Supervised, Unsupervised and Semi-supervised Learning with Real-life Usecase

In our previous article (here), we discussed the classification of the Machine Learning models on five different bases. Based on the nature of the input data we provide to the machine learning algorithms, ML models can be classified into four major categories.

  • Supervised Learning
  • Unsupervised Learning
  • Semi-Supervised Learning
  • Reinforcement Learning

In this article, we will discuss these categories in more detail.

Key questions that are being answered in this blog

  • What are Supervised, unsupervised, semi-supervised, and Reinforcement Learning? How are they related to each other? 
  • Why are these terms named “Supervised” and “Unsupervised”?
  • How are classification, regression, or clustering algorithms linked with supervised and unsupervised Learning?
  • What are the famous algorithms associated with supervised or unsupervised approaches? Why are most real-life scenarios more likely to be related to semi-supervised Learning?

Let’s start and dive deeper into these categories without any further delay.

Supervised Learning

Supervised Learning is a category in which we feed labeled data as input to the machine learning model.

supervised learning example image

The input and output values are already known, and the machine learning algorithm learns the mapping function. Mathematically, for Y as the Output and X as the input, machine learning algorithms try to find the best mapping function f such that Y = f(X). If you observe closely, Learning happens like some supervisor supervises the learning process. We already know the answers; hence algorithms try to map the function so that the predicted output must be close to the actual output. 

Let’s say the machine has learned a mapping function f predicting the values Y’ for every X passed as an input to the function. Once the difference between predicted (Y’) and actual (Y) goes below a certain threshold (in simple terms, errors become negligible), learning stops.

Supervised Learning can be further categorized as follows:

  1. Classification: Taking the example of the below image, images of shapes are the input to the machine learning model, and labels of those images as shape names (The labeling process is called annotation) is the output data. Based on these input and output data, the model learns to predict the category of unseen image data, whether it is a rectangle, circle, triangle, or hexagon.

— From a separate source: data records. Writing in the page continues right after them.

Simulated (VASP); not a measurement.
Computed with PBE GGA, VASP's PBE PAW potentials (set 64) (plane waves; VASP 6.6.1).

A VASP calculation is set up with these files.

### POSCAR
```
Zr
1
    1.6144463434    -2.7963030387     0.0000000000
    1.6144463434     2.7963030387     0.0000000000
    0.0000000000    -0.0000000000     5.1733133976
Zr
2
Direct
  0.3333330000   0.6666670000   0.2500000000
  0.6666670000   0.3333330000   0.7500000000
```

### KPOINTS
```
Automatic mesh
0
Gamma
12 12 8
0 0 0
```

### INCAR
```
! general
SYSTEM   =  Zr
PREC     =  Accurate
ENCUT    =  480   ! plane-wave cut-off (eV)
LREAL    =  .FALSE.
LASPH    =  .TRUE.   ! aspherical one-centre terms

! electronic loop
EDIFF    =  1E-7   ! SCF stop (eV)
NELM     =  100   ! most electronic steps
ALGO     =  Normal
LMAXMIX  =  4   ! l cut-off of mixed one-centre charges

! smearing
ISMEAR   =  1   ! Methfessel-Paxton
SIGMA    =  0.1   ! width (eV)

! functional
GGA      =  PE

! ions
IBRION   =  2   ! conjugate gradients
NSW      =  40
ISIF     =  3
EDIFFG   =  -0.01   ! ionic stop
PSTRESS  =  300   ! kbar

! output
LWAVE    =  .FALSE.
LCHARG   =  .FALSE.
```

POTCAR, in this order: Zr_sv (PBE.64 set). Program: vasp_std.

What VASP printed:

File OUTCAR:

Supervised learning example image 2

2. Regression: The example of the below image shows the experience (in years) on the X-axis. For every experience, there is one salary (per month Rupees) on the Y-axis. Green dots are the coordinates (X, Y) in the form of Input and Output data. The regression problem tries to find the continuous mapping function from input to output variables, for example, the blue line in the image.

If the order of the mapping function is fixed to 1, which is a linear function, the model will learn the blue line shown in the image.

Regression Example

Some famous use cases of Supervised Learning are:

  • Object detection and Image Classification: Find whether a cat is present in the image or not; if yes, then find the location of the cat in that image.
  • Recommendation systems: If someone has bought a new home, automatically suggest new furniture as most people bought them together.
  • Time Series prediction: If the last three days’ atmosphere temperature of India was 21°C, 22°C, and 21°C, respectively, then what would be the temperature for tomorrow?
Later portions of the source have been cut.